Lack of awareness of the problems can seriously distort research, particularly in disciplines such as history where quantitative skills training has been largely absent in recent decades. To take one example, the Ngram in Figure 1 compares absolute numbers of references in the archive to malaria, tuberculosis and Ebola. Taken at face value, it seems to illustrate a significant increase in mentions of all terms, rising more or less to a peak in 2010, with some interesting looking dips in previous years. But in fact this is what any Ngram based on absolute numbers will look like – there is not very much data in the archive at the start of the period so the curve will always be upwards; there are always periods of reduced data collection which will cause dips in the graph at the same points. The results are essentially meaningless. A graph showing the relative number of mentions compared to the archive as a whole reveals a very different picture. From 1999 onwards, malaria clearly predominates as a term, and there is an interesting peak in references to Ebola the following year (Figure 2). This kind of visualisation can be enormously useful as a route in to complex data, but it is no substitute for understanding the data in the first place.

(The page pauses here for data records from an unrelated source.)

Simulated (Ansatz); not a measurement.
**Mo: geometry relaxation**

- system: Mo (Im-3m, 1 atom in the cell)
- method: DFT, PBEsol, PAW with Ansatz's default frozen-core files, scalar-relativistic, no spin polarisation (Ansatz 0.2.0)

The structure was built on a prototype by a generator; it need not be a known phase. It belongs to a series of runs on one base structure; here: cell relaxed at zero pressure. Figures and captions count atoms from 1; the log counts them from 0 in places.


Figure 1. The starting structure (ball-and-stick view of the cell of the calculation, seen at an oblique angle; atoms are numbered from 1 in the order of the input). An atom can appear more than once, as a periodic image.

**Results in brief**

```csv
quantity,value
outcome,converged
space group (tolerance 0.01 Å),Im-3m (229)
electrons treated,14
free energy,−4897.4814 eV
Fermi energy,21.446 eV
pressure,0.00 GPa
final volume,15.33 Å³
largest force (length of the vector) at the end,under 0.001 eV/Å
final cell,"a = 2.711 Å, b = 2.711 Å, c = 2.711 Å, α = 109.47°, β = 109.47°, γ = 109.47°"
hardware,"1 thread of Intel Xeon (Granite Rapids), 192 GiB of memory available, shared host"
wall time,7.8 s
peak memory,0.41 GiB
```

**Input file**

Once you begin to understand the data, however, visualisation can be extremely effective. The Oxford Internet Institute, for example, has used information about links contained in the dataset to map UK central government online. It is possible to see immediately which government departments are well connected, which are relatively isolated, and the degree of reciprocity in the linkages between them. Similarly, a series of graphs produced by the British Library, drawing on a representative sample of the larger archive, reveals the waning importance of universities in the UK domain. In 1996, the ac.uk domain accounts for 39% of all links captured in the dataset, but by 2008, this figure has declined to just 1%. Neither of these visualisations allows us to understand why something is happening, but they do reveal information which can only be detected at scale. The question of how much importance we ascribe to a link – fundamentally what it means – is, of course, much more complex and will vary depending on a huge range of criteria.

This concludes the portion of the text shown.